[Date Prev][Date Next][Thread Prev][Thread Next][Date Index][Thread Index]
RE: [xml-dev] XML Database Decision Tree?
- From: "Champion, Mike" <Mike.Champion@SoftwareAG-USA.com>
- To: xml-dev@lists.xml.org
- Date: Thu, 18 Oct 2001 09:50:51 -0400
> -----Original Message-----
> From: Leigh Dodds [mailto:ldodds@ingenta.com]
> Sent: Thursday, October 18, 2001 8:54 AM
> To: Magick, Brian; Ranjeet Sonone; xml-dev@lists.xml.org
> Subject: RE: [xml-dev] XML Database Decision Tree?
>
>
>
> > -----Original Message-----
> > From: Magick, Brian [mailto:Brian.Magick@compaq.com]

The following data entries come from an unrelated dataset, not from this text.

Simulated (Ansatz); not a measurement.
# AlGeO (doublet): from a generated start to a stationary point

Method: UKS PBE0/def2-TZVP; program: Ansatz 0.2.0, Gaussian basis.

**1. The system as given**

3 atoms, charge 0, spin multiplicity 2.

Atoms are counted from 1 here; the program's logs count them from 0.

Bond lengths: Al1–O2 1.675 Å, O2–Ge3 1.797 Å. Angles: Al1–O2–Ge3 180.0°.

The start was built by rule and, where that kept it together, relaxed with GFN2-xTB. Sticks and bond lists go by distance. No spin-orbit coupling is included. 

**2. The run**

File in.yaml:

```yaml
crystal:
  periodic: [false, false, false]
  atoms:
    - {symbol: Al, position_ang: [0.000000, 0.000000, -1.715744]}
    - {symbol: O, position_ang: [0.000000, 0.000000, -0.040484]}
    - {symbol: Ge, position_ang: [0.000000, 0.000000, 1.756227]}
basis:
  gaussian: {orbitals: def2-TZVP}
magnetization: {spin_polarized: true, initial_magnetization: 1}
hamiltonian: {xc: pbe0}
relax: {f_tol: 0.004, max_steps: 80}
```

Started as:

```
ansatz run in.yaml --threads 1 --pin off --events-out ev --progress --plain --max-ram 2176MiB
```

> > Sent: 17 October 2001 20:41
> > To: Ranjeet Sonone; xml-dev@lists.xml.org
> > Subject: RE: [xml-dev] XML Database Decision Tree?
> >
> It's a fairly common XML design pattern to have a head-body structure
> to your schema [2]. e.g. metadata (author, title, etc) and
> content (paras, markup, etc). Processing the XML to pull out the
information
> in the head into standard relational tables, whilst leaving the content
> as a BLOB or referenced file meets most requirements.
>
> Generally speaking it's the head information that needs
> indexing, will be most queried on, etc. It's usually least likely to
include
> mixed content which makes the decomposition easier.
That's a good point. Twisting it around to reflect my biases <grin>, I'd
put it something like: If you have "document" XML and the schema is easily
separated into easily normalizeable metadata and arbitrarily structured
text content, and most queries will be on the metadata, an XML-enabled RDBMS
that extracts some elements into tables and other elements into CLOBs may be
the most appropriate. If you anticipate frequent queries on the actual
document structure and content, a native XML DBMS may be more appropriate.
For example, if you want to know the name of a play by Shakespeare that has
a character named "Puck", the RDBMS+CLOB approach will handle it; if you
need to know which scenes in Shakespeare plays have lines in which the
character Puck says something about Oberon, you'll probably need the
features of a native XML DBMS.
Which reminds me of another "rule" I'd suggest: If you need to do queries
that exploit the recursive structure of your data, a native XML DBMS will
tend to be more appropriate than a "raw" RDBMS. For example, if you need to
know which products contain assemblies or sub-assemblies, or
sub-sub-assemblies ... that contain a particular part, XPath-based query
languages will handle it better than SQL-based languages. (The "bill of
materials" query is a well-known challenge for SQL, but a piece of cake in
XPath). I guess to be fair, I'd have to say "if you need to do queries that
involve joins across metadata in different collections, an RDBMS-based
approach will tend to be more appropriate than a native XML DBMS, at least
until some flavor of XQuery is widely supported."
Ya know, I'm beginning to see the outline of a decision tree in here after
all!